Just me and my demons

Chances of rain this evening and tomorrow. That makes two Fridays in a row, if it comes to pass. Not an end to the drought by any stretch of the imagination, but it’s a start.

Had a call from Pete Crowther today, asking me if I would consider editing one of his forthcoming books. Heck, when someone like Pete asks, how can you say no? So I didn’t. Today’s newsletter from PS Publishing has some of the details about the project, but my job probably won’t kick in until sometime later this year or early next. Cool getting the chance to work with PS Publishing, though.

I don’t usually catch bloopers, but I spotted one on The Mentalist last night. A subtle one. When Lisbon brings the pizza to Hightower at the camp hideout, Hightower is reading while her kids are playing. I’m always curious about what characters in shows and movies read, so I kept an eye on the book to see if I could make out the title or the author. As Lisbon approaches, she sets the book down on the picnic table, face up. There’s an immediate cut to the reverse angle shot and the book is now face down. Alas, I couldn’t make out any details about the book, though.

Pretty amazing ending to The Mentalist, though, right? First off, there’s the question of what Laroche has in the Tupperware dish in his safe. His secret that must be maintained at all cost. Whatever could it be? Personal, he said. Very personal. “You’re a fascinating man, Patrick. Who knows what you might have achieved in this world were you not quite so damaged.” What is Laroche’s damage?

The bombing plot was a little overblown, but it had it’s moments. I loved Patrick’s reaction to seeing Lisbon in the bridesmaid’s dress. “Beautiful, a princess. An angry little princess. Someone stole your tiara.” Per usual, Cho doesn’t even blink when he says they have to go to a crime scene. “You might want to change.”

Hightower is ready to come in from the cold, especially after her cousin, who’s been helping her hide, is murdered. “Are you alone?” she asks Patrick. “Just me and my demons,” he answers. Is that the first time anyone has called Cho by his first name? (Kimball)

Okay, I want to go on the record here: I totally called it. I knew who the mole was two or three weeks ago. I found at least one post (May 6) where I said this, and I thought there was another because I’ve had this notion for a while. So I was pretty disappointed when it looked like I was wrong at first. “It’s not you, it’s me,” Craig says at the end, the stereotypical brushoff. I guess that mean’s the wedding’s off. I wonder about the necklace he gave Grace. When he did so, I thought that it might be bugged, but if that was the case he would have heard everything and cottoned onto Patrick’s floor gag. He pulled it off her neck at the end. Given that she just put a bullet in her fiancé, I was a little disappointed when she went to him instead of tending to Lisbon in the aftermath.
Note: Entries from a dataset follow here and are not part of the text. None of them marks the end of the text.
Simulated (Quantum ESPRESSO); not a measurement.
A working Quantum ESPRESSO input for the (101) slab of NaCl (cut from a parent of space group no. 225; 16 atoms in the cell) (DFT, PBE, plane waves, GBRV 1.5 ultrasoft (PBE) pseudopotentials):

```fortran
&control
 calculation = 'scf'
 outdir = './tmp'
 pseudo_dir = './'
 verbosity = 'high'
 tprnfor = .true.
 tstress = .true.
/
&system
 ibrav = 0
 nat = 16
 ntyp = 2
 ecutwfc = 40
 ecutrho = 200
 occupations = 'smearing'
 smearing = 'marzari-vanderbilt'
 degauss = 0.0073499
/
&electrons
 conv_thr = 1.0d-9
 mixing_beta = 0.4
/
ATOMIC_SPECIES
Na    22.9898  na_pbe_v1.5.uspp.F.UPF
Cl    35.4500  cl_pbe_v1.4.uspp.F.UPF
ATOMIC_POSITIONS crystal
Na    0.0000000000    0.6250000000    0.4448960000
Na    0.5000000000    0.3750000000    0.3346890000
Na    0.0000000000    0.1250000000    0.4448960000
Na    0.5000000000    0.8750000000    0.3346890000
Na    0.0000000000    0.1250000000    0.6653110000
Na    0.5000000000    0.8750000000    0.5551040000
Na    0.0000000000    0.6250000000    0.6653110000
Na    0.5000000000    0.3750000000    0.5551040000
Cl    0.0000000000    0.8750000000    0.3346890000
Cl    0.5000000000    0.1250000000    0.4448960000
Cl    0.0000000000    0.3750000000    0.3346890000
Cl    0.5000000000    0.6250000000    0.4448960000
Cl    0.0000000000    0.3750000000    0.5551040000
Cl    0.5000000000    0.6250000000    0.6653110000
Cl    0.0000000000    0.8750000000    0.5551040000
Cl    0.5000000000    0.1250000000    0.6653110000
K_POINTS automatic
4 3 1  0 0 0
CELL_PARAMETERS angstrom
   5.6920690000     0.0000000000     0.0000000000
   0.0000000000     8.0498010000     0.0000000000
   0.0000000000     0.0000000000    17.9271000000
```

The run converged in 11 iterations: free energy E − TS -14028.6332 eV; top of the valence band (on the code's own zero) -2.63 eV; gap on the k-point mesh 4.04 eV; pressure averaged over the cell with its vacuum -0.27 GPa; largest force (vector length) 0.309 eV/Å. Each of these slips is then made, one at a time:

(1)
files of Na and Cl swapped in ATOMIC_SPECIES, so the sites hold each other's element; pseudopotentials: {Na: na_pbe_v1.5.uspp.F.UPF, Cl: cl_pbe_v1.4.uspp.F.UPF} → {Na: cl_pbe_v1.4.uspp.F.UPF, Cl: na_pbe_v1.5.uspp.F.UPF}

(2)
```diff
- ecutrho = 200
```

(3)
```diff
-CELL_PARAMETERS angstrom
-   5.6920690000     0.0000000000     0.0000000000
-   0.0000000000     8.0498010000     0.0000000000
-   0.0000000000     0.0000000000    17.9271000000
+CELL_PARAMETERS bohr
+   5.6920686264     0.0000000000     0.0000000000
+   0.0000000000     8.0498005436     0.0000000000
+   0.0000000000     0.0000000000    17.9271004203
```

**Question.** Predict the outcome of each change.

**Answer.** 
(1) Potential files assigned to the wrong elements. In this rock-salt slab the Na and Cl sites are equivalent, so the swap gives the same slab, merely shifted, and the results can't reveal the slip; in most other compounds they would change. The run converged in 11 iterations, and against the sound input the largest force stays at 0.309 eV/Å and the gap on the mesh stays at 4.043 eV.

The last several minutes, though, were amazing. I noticed the guy sitting in the food court before and wondered if he was someone we should pay attention to. The voice was convincing. I remember thinking when we first heard it (when Red John quoted the poem that Cho knew by heart, of course) that Red John might be a woman. The conversation at the table was so surreal. “I want to release you from this curse you are under,” Red John says. “I look at it more like a hobby,” Patrick returns. Red John then teases Patrick, saying that he’s not the devil or a monster, just an regular human being with flaws and vices and problems, just like everybody else. “I’m not worth ruining your life over.” Then he has to dig a little deeper, telling Patrick to live his precious life, find a woman to love, start a family…the very things Red John took from him. Patrick’s response: when you’re dead.

Finally, Red John provides the proof Patrick needs to believe that this really is his nemesis. Details about wife and daughter that seemed to ring true with him. Patrick seems emotional. Vulnerable. And then he does the unexpected and uses one of those guns he’s always condemning everyone else for. His mission is at an end. He puts the gun conspicuously and gingerly on the table, calls for the check (the woman looks at him like he’s insane: no blame there) and calmly drinks his tea while the police arrive.

Where does the show go from here? If that really was Red John, we still have a lot of unanswered questions. How does he get an FBI agent to do his bidding? What power and influence does he did he possess? It’s possible that Lisbon won’t believe that he really is Red John, which would be a nice reversal next season, provided Patrick doesn’t spend all 23 episodes locked up in jail. Pretty amazing.